Details of the two modes of implementations can be found in PingProvider.java
API | Required | Default If Not Set | Details |
---|---|---|---|
preparePing() | Required | n/a | Starting point of ssh. Set protocol as "Ping". |
setPingMode() | Optional | InetAddress | Process or InetAddress based. Default as InetAddress mode. InetAddress requires Root privilege. |
setPing TimeoutMillis() | Optional | 500 | The timeout in milliseconds. |
setPing NumRetries() | Optional | 1 | The number of retries. |
APIs on TCP
The APIs to set TCP properties are named with setTcp*().

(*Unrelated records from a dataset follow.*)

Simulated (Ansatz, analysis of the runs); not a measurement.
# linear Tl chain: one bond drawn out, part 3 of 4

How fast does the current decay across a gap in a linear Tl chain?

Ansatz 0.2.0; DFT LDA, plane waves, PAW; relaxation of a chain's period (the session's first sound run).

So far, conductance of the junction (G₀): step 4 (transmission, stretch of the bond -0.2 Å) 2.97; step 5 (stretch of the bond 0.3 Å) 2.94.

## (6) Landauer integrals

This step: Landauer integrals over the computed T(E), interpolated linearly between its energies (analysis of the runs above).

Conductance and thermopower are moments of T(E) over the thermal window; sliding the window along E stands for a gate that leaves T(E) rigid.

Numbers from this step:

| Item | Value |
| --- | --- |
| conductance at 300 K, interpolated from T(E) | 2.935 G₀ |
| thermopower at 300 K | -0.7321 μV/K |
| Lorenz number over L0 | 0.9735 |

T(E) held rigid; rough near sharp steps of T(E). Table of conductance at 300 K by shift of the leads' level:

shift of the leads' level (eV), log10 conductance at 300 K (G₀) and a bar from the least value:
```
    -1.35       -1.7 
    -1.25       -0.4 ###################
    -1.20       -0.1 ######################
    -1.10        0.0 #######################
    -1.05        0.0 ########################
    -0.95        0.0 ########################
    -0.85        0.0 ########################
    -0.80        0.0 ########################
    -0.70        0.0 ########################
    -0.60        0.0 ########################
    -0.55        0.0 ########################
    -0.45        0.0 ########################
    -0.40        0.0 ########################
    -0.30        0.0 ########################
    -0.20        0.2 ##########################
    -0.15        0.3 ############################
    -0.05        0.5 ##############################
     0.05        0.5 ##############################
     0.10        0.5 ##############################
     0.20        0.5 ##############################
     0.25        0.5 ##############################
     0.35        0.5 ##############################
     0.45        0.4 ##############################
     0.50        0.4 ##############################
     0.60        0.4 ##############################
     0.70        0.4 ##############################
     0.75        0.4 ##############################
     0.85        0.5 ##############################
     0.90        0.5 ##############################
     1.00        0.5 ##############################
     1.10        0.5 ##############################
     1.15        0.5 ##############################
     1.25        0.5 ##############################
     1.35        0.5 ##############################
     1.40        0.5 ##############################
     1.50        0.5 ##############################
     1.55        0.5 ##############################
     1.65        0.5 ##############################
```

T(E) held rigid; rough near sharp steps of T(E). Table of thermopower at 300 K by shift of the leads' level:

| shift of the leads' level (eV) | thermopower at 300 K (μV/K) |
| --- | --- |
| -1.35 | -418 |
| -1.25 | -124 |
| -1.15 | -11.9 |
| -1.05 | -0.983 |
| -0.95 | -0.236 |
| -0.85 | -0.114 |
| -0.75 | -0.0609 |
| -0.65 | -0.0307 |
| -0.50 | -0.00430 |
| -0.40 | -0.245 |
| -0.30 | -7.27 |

API | Required | Default If Not Set | Details |
---|---|---|---|
prepareTcp() | Required | n/a | Starting point of TCP request. Set protocol as "TCP" and the request string. |
setTcpPort() | Required | n/a | A port number server listens on. |
setTcp Connect TimeoutMillis() | Optional | use default 2000 | The connection timeout in milliseconds. |
setTcpIdle TimeoutSec() | Optional | use default 5 | The idle timeout for the channel to close the connection. |
setTcp ChannelFactory() | Optional | use the default one | If not set, will use the default one in TcpSshPingResourceStore. |
APIs on UDP
The APIs to set UDP properties are named with setUdp*().
API | Required | Default If Not Set | Details |
---|---|---|---|
prepareUdp() | Required | n/a | Starting point of UDP request. Set protocol as "UDP" and the request string. |
setUdpPort() | Required | n/a | A port number server listens on. |
setUdp IdleTimeoutSec() | Optional | use default 2 | The idle timeout for the channel to close the connection. Similar to a read timeout. |
APIs on Variable Replacement for Heterogeneous Requests
When the protocol is HTTP, the request's entity body, request URL, and also the header part can be putting as a template with variable denoted with "$VariableName".
More complex replacement samples are available in the test cases.
Different requests to different target hosts
Here is the example of hitting 3 different APIs on 3 different servers. $JOB_ID is the variable being replaced. The API to use is setReplacementVarMapNodeSpecific(). Complete sample code is here.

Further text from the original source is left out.